In winter gardens, a marriage of botany and stark beauty, there is much to see in the subtleties, especially in the variety of plants in local botanic gardens across the country. For a brisk winter stroll I selected the Brooklyn Botanic Garden, which this year is celebrating the centennial of its founding in 1910.

Unlike the tragic hero of Franz Schubert’s song cycle “Winter Journey” (“Tearless I must face the cold/Through the bitter weather”), multitudes of New Yorkers joyously headed for Central Park to experience in bright sunlight the season’s first pristine snowfall on a preholiday Sunday. And in late-afternoon dusk, under the glow of lamplight, the glistening field of white seemed etched by circuitous paths marked in the distance by streams of brightly clad walkers and the shadowy silhouettes of fences. “Invigorating crisp, clean air” was the motto of the day.

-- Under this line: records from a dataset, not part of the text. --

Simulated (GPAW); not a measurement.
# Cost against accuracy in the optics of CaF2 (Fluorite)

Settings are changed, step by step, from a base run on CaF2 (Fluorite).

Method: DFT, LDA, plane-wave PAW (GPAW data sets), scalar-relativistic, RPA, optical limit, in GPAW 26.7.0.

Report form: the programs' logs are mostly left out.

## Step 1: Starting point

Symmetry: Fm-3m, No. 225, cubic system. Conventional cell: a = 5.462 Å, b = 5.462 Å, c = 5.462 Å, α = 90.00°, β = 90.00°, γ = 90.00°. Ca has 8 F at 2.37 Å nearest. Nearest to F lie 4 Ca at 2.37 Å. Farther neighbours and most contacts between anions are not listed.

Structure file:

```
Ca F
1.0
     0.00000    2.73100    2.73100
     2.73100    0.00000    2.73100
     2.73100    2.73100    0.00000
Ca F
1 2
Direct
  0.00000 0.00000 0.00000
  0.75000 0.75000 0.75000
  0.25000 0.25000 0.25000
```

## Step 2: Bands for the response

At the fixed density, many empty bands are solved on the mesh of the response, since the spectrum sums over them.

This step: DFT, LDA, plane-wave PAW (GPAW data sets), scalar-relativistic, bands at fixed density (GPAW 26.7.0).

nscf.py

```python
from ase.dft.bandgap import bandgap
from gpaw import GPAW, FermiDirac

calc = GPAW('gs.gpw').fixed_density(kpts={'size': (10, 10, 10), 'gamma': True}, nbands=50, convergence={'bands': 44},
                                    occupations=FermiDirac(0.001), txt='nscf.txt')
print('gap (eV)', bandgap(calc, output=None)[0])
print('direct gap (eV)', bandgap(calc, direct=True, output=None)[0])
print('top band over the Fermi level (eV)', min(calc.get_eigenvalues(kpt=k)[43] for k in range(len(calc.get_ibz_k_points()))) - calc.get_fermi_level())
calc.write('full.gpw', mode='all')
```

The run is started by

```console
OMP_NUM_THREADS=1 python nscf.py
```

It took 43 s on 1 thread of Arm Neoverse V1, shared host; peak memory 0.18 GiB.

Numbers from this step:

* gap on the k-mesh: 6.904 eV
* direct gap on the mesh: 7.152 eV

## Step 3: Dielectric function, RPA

For me the winter walk, with or without snow, offers visual pleasures akin to an appreciation of sculpture with the gnarly shapes of trees unadorned and with myriad bare branches like delicate abstract drawings. But more important, with the new year begun, January ushers in an introspective period best indulged on solitary walks without the usual distractions of colorful palettes and lush foliage.

Yet, there is much to see in the subtleties, especially in the variety of plants in local botanic gardens across the country. Since their earliest days in Europe, attached to universities, botanic gardens have thrived in urban centers; their beauty derives from scientific displays required for the orderly study and conservation of plants. But like local parks, they also play an important role as social and community environments.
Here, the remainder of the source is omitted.